Question 1120541: MTV states that 75% of all college students have seen at least one episode of their TV show "Jersey Shore". Last month, a random sample of 120 college students was selected and asked if they has seen at least one episode of the show. Out of the 120, 85 of them said they had seen at least one episode. Is there enough evidence to claim the population proportion of all college student that have watched at least one episode is less than 75% at the 0.05 level of significance?
A) Are the requirements met to run a test like this?
B) What are the hypotheses for this test?
C) Compute the test statistic and the p-value for this test.
D) What is your conclusion at the 0.05 level of significance?

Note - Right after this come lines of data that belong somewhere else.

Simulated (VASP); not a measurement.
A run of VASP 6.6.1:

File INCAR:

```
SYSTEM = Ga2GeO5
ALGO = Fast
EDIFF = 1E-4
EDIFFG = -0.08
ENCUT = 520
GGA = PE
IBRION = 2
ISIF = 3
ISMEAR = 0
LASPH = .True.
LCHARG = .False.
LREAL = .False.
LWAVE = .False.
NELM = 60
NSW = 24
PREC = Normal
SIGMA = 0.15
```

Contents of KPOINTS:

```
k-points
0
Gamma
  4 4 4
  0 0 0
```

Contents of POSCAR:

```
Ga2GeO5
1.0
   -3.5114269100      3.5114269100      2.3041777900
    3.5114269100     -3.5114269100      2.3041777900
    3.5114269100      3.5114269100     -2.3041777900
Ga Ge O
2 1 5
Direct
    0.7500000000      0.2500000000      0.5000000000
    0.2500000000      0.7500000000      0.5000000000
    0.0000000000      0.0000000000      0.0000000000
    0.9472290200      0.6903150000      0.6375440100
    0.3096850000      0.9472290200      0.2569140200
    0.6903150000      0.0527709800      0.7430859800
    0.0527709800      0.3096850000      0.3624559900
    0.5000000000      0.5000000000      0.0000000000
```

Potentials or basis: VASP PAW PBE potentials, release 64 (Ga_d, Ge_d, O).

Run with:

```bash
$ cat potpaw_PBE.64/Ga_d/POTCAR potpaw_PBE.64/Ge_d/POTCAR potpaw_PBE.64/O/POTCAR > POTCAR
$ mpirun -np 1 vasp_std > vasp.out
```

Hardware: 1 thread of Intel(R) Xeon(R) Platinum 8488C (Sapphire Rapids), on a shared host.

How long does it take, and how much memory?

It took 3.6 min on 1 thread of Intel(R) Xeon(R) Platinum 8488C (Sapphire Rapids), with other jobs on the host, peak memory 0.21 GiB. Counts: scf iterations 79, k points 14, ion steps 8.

Answer by Boreal(15235) (Show Source):
You can put this solution on YOUR website! Yes,random sample with population defined as a one sample proportion test
Ho: p is >=0.75
Ha: p is < 0.75
alpha is 0.05 P{reject Ho|Ho true}
test stat is z=(p hat-p)/sqrt (p*(1-p)/n); p hat is 85/120, the point estimate, or 0.708
Critical value z<-1.645 one tail test
z=(0.708-0.75)/sqrt (0.75*0.25/120); sqrt term is 0.0395
=-0.042/ 0.0395
=-1.05
Fail to reject, p-value 0.15. Insufficient evidence to say that the true proportion is less than 0.75.